The Financial Services Commission said on the 21st that applications to enroll in Youth Future Installment Savings, a policy finance product to support asset building for young people, will be accepted for two weeks from the 22nd through the 3rd of next month. Including government contributions and tax exemptions on interest income, participants can achieve an effect similar to signing up for an installment savings account with an annual rate of up to 19%.

Youth Future Installment Savings is available to people ages 19 to 34 (born Jan. 1, 1991, to Aug. 7, 2007). You can enroll only if your income for the previous year is verified by the National Tax Service, and for those who completed mandatory military service, the service period (up to six years) is excluded when calculating age.

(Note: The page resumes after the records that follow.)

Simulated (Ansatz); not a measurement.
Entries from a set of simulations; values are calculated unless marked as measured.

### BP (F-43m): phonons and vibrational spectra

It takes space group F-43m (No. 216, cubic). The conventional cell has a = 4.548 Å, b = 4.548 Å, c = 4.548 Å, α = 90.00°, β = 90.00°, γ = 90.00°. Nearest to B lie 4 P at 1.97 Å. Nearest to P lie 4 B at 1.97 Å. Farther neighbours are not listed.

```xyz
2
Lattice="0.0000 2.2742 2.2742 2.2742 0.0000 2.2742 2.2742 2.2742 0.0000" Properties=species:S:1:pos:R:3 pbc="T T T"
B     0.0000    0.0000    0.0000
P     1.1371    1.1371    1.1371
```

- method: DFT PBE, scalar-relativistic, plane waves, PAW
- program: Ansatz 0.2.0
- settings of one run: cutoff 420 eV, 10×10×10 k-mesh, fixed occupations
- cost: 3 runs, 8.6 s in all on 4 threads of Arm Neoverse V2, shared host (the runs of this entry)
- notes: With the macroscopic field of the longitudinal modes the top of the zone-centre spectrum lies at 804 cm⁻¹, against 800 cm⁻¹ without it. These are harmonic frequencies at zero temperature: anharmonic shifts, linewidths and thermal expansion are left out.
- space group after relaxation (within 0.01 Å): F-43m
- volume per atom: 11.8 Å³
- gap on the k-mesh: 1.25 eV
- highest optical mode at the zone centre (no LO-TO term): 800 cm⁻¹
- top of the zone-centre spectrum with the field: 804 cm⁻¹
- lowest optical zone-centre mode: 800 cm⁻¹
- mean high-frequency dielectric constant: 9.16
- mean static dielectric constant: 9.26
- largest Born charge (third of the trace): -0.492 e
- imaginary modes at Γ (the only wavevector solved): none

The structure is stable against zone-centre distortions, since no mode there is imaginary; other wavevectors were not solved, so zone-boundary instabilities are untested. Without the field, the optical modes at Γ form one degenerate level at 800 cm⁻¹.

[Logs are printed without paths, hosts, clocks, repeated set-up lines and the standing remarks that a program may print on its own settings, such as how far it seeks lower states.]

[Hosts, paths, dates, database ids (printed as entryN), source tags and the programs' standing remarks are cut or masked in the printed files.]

A view of the Financial Services Commission /Courtesy of Financial Services Commission

For the standard type with a 6% government matching contribution, wage earners with total annual salary of 60 million won or less (comprehensive income of 48 million won or less) and small business owners with annual revenue of 300 million won or less are eligible to enroll. Among employees of small and midsize enterprises (SMEs), those with total annual salary of 36 million won or less, newly hired SME workers with total annual salary of 60 million won or less, and small business owners with annual revenue of 100 million won or less can enroll in the preferential type, which provides a 12% government contribution. Enrollees must have household income at or below 150% to 200% of the median income standard.

The standard type offers an effect equivalent to a simple-interest installment savings account with an annual rate of 13.2% to 14.4%, and the preferential type 18.2% to 19.4%. Deposits are made on a free-savings basis up to a monthly maximum of 500,000 won, with a three-year maturity.

Youth Future Installment Savings can be opened non-face-to-face through the apps of participating financial institutions. From the 22nd to the 26th, applications will follow a five-day rotation based on birth year: on the 22nd, those whose birth year ends in 1 or 6; on the 23rd, 2 or 7; on the 24th, 3 or 8; on the 25th, 4 or 9; and on the 26th, 5 or 0 are eligible to apply.

You cannot enroll in both Youth Future Installment Savings and the existing Youth Leap Account at the same time. New enrollment is not allowed even after the Youth Leap Account matures, but existing Youth Leap Account holders may switch to Youth Future Installment Savings. Youth Future Installment Savings does not select enrollees on a first-come, first-served basis. However, if the number of applicants who meet the eligibility requirements exceeds the budgeted support capacity, the plan is to select enrollees in order of lower individual income.